In a discovery by Iranian google map users, the name of Tehran’s longest and most prominent avenue, Valiasr, has reverted to its previous name “Pahlavi,” named for the former Iranian monarch.
The user-initiated change, which sparked interest and notice by Iranian users, came as a surprise to many as protesters in Iran are currently marching against the Islamic Republic and tearing down street signs created by the regime.
In August 2015, the name of Valiasr street, which runs 18 kilometers from the south of the capital of Tehran to the north, reverted to Pahlavi for a short time, prompting the Islamic-state broadcaster IRIB to report the incident and label it “Google’s mischief.”

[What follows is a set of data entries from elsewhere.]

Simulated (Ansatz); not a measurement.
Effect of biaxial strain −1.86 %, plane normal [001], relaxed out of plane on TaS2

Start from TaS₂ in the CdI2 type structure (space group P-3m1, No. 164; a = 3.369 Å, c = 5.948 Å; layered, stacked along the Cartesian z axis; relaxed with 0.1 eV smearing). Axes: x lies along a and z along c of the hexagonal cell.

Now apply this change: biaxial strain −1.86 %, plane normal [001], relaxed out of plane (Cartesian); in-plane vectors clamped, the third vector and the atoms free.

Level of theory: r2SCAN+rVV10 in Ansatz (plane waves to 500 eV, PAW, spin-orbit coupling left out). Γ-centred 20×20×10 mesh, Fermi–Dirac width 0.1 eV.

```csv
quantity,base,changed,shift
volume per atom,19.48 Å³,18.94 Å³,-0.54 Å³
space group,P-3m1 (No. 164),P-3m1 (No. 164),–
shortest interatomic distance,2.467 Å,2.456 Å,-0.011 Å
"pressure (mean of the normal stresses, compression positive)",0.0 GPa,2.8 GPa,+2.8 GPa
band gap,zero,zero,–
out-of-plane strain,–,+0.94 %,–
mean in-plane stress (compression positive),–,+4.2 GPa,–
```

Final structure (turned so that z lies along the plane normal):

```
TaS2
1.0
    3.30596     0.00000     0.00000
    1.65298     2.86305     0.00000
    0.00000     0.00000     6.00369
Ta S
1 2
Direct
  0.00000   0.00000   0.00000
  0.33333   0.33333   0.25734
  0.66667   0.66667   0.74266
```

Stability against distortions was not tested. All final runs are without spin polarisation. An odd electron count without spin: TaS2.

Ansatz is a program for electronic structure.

Not only have street names been changed to their pre-revolution labels , but buildings like the Vozara hotel-apartment in Tehran’s Vozara Street, now shows as Mahsa Amini Hotel Apartment.
Some speculate that the hotel apartment’s name was changed, given that it was at the morality police headquarters on Vozara Atreet, where the 22-year-old had a stroke caused by alleged blows to her head while in custody. On social media, many have called to rename the street after Amini.
However, Google might have nothing to do with the change, which Iranian supporters of the former monarchy in Iran and abroad have hugely welcomed.
While individual users cannot change the names of the city, town, village, and streets on the maps, names can be altered using Google’s feedback feature of the maps if enough users report them as incorrect and suggest alternatives.
For many Iranians opposed to the regime, apps like Google maps and others have become a new arena to combat the Islamic Republic, demanding regime change and that companies and governments support regime change.
Valiasr Street is considered the longest in the Middle East region, going through several names since its completion in 1933 after being built for 11 years. The road was originally called Pahlavi Avenue, after the Iranian Shah Reza Pahlavi, the founder of the Pahlavi dynasty and father to the late Shah of Iran, Mohammad Reza Pahlavi.
Following the Islamic Revolution of 1979, many roads, towns, cities, and streets were renamed under the new regime, which sought to erase any memory of the Iranian monarch.
At first, many streets were named after former Iranian prime minister Mohammad Mosaddeq but later changed by the ayatollahs who purged the new Islamic government of the late Iranian Prime Minister’s supporters.
Several years after the Islamic revolution of 1979, the Islamic Republic named the roads after historical and contemporary Islamic figures. With protests ongoing since September, Iranian protesters have torn down signs like Palestine Street and (Islamic) Revolution Street while calling for the government’s overthrow.
In response to the protests, the Islamic Republic has accused the protests of being supported by foreign forces and has ordered security forces to engage in brutal crackdowns.
Despite facing arrests and being killed on the streets, protesters in Iran continue to denounce the mullahs in Iran and destroy signs, posters, and labels honoring the Islamic regime.